June 20 (Bloomberg) -- Atlantic Power Corp. agreed to buy Capital Power Income LP for C$1.09 billion ($1.11 billion) in cash or shares, more than doubling its electric output capacity.
Capital Power’s unitholders will receive either C$19.40 in cash or 1.30 shares of Atlantic Power, which would be C$19.44 based on the June 17 closing price, the companies said today in a joint statement. The offer represents a 4.1 percent premium to the June 17 closing price.
Capital Power, based in Edmonton, Alberta, began a review of its strategic alternatives in October, including a potential sale. The deal, which was unanimously approved by both boards, is expected to be completed by the end of the year, according to the statement.
“This is a transformative transaction for Atlantic Power,” said Barry Welch, chief executive officer of the Boston-based company. The purchase will add 1,245 net megawatts to Atlantic Power’s holdings, from 871 megawatts today.
Atlantic Power is an independent producer of electricity with interests in 13 power-generation projects across 10 states, a biomass project under construction in Georgia and an electric transmission line in California, according to its website.
Capital Power, which was formed in 1997, saw its net income fall by nearly half to C$30.5 million in 2010 compared with C$57.6 million a year earlier, according to the company’s annual report.

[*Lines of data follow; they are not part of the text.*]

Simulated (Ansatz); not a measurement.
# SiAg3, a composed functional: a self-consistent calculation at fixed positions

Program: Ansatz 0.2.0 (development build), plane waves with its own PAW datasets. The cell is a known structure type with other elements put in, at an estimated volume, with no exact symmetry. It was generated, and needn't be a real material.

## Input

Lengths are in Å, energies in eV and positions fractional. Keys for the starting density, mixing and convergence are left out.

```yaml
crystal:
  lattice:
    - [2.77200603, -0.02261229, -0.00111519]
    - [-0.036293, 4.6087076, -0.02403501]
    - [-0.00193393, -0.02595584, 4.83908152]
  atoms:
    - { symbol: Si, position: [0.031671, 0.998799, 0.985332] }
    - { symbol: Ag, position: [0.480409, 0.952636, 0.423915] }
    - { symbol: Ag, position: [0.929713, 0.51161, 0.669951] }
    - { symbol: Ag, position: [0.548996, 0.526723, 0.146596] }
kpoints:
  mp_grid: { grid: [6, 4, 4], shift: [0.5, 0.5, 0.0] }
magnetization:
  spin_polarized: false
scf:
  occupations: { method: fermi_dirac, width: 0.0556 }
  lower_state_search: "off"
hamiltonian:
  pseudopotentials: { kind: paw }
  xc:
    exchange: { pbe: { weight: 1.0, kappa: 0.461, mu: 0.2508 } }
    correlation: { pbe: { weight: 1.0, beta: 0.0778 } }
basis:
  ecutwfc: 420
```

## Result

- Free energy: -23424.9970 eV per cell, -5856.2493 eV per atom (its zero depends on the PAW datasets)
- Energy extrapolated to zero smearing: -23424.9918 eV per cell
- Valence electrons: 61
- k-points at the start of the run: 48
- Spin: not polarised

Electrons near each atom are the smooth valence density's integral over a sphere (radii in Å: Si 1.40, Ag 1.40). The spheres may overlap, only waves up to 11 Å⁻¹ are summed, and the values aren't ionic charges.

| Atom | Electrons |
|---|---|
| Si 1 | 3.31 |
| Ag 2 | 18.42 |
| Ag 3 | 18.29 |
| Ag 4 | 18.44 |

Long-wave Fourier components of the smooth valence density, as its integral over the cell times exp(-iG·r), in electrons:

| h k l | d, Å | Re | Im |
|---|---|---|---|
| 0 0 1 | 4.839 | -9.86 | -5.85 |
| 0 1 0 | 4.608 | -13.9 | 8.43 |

TD Securities Inc. and Morgan Stanley were financial advisers to Atlantic Power. CIBC Worldmarkets Inc. and Greenhill & Co. Inc. were financial advisers to Capital Power. Goodmans LLP was Atlantic Power’s legal adviser, Frasier Milner Casgrain LLP and K&L Gates LLP served as legal advisers to the manager of Capital Power. Norton Rose OR LLP and Richard Shaw PC advised Capital Power.
Units of Capital Power rose 65 cents, or 3.5 percent, to C$19.28 at 3:59 p.m. on the Toronto Stock Exchange. Atlantic Power fell 7 cents to C$14.89 at 4 p.m.